You have to put each truck in a gear that puts the engine where it makes optimal power - because you CAN do that in the real world . Diesel guys seem to have this mentality that since their truck can't downshift 2-3 gears at highway speeds and rev out to 5000 RPM - that the gassers shouldn't be allowed to either - even though they can.
Will a gasoline engine get good fuel economy screaming at 5000 RPM up a hill? No. Will it be pleasant to hear/feel a gasoline engine screaming along at 5000 RPM up a hill? No. Will the engine last 1,000,000 miles screaming along at 5000 RPM? Probably not. But will a specific HP gasoline engine pull the same load as a diesel with the same HP if you let each engine go into their sweet spot for power? Yes it will.
That is why the diesel is the premium engine. It will let you pull the same load as the gasser but it will do it without revving out so high, get better fuel economy doing it, and with the latest generation of diesels probably quieter too.
Every test on here disproves what you say about the horsepower issue. Like I said two pages ago, the v10 on the second pull off was 9mph slower with a documented 15 hp difference, even programmed, which should give it a hp advantage it lost. Tell me one shred of proof to back what you are saying, because I have two forum pull offs and two magazine articles to prove what I am saying.
These trucks are not made to drag race with trailers. That is really good for your motor running 4 and 5 grand. Your truck was at 5 grand every time before it shifted. The PSD was smooth at 3 grand and only went up to 3500. What are you getting driving like that 7mpg? The PSD will get 12. I had a 2005 V-10 with 4:10 and for what I do with my truck the PSD is way better. If the V-10 is such a great motor why did they get rid of it for 2011? And running your truck and pulling the load you said you did in your video good luck finding all the pieces when either you blow up your motor or you roll your truck over pulling 21,000lbs at 80mph!
These trucks are not made to drag race with trailers. That is really good for your motor running 4 and 5 grand. Your truck was at 5 grand every time before it shifted. The PSD was smooth at 3 grand and only went up to 3500. What are you getting driving like that 7mpg? The PSD will get 12. I had a 2005 V-10 with 4:10 and for what I do with my truck the PSD is way better. If the V-10 is such a great motor why did they get rid of it for 2011? And running your truck and pulling the load you said you did in your video good luck finding all the pieces when either you blow up your motor or you roll your truck over pulling 21,000lbs at 80mph!
More diesel owner blind ignorance.
Again-repeating myself for those that choose to ignore facts.
Originally Posted by From previous posts
I had to go dig up my article on the torture testing that all of Ford's gasoline engines endure before they're released for public sale.

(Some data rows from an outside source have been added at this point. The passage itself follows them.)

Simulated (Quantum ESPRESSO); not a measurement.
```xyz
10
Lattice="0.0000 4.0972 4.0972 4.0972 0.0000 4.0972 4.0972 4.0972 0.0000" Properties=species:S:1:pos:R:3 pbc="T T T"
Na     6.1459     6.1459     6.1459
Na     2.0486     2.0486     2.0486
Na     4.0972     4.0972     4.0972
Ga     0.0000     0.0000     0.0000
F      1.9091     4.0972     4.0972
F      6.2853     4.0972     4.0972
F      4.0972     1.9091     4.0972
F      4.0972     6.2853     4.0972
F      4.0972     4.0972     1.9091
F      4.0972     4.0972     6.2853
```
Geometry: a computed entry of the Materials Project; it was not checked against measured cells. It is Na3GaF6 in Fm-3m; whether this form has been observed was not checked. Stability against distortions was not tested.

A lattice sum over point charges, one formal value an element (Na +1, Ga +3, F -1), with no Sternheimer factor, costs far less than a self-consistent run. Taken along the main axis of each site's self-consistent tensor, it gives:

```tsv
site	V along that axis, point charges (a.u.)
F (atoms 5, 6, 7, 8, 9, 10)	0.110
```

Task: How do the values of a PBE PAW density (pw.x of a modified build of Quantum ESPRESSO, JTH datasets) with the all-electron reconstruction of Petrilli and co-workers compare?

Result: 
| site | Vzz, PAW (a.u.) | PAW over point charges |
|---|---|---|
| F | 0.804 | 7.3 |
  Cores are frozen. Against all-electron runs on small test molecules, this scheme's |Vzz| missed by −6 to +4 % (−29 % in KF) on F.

Besides meeting the performance goals
the Coyote had to pass all of Ford’s standard
durability tests. These dyno sessions
are incredibly brutal, always far exceeding
what any rational customer would do to
his engine, and occasionally surpassing
what is physically possible in a car.
We observed some of this internal
combustion water-boarding, and for
anyone with a foot-pound of mechanical
sympathy it isn’t pretty. Engines run fatigue
cycles equivalent to 62 Daytona 500 races.
Others replicate customer drive cycles
for 1,000 running hours to include 1,000
cold starts, plus hitting its peak torque
and power for sustained periods. That test
alone runs 100 hours a week for two and
a half months.
We witnessed another torture session
where the engine was run at WOT for
several minutes, the headers glowing just
a hint of red, then the engine shut off and
after several seconds of sitting, -20 degree
ice water was forced through the cooling
system. Frost formed on the test rig as the
engine was about frozen to death, then the
ice water stopped, the engine started and
after a handful of seconds idling was taken
back to max rpm, max load for another
heat cycle up to 225 degrees. Each complete
cycle takes about 10 minutes, and
the engine must survive days of these nonstop
thermal shocks.
Most incredibly, “It can’t be on its last
legs at the end of the test,” says Mike. “It
can’t be that it hasn’t seized yet, we need
to see crosshatching on the cylinders, no
full-face ring wear, leak down needs to be
below, oh, eight percent; it has to be very,
very functional and could go do it again,
quite frankly.”
That is more than sufficient proof that the gasoline engine offerings are "tough enough" for use in just about anything,and will NOT be harmed by "screaming" at any RPM that it's designed to run at.
That's 4,000 HOURS of runtime at the engine's peak HP RPM and also the exact same test ran at the engine's peak Torque RPM.
JL
These are facts. 5000rpms WILL NOT harm a 6.8L. It WILL run at that RPM for DAYS on end without blowing up, or otherwise being damaged.
JL
He'd have probably argued about my datalog screenshots showing the unloaded 0-60 of 7.21 seconds too. I notice when I posted that before it never got any responses either.
JL
That's because the person talking about 7 second 0-60's can no longer post here.
Every test on here disproves what you say about the horsepower issue. Like I said two pages ago, the v10 on the second pull off was 9mph slower with a documented 15 hp difference, even programmed, which should give it a hp advantage it lost.
I take it you have never driven a truck with a 4R100?
Originally Posted by Big George 75
. If the V-10 is such a great motor why did they get rid of it for 2011?
They dropped it in the F250 and F350 and moved it up to the F650 and F750.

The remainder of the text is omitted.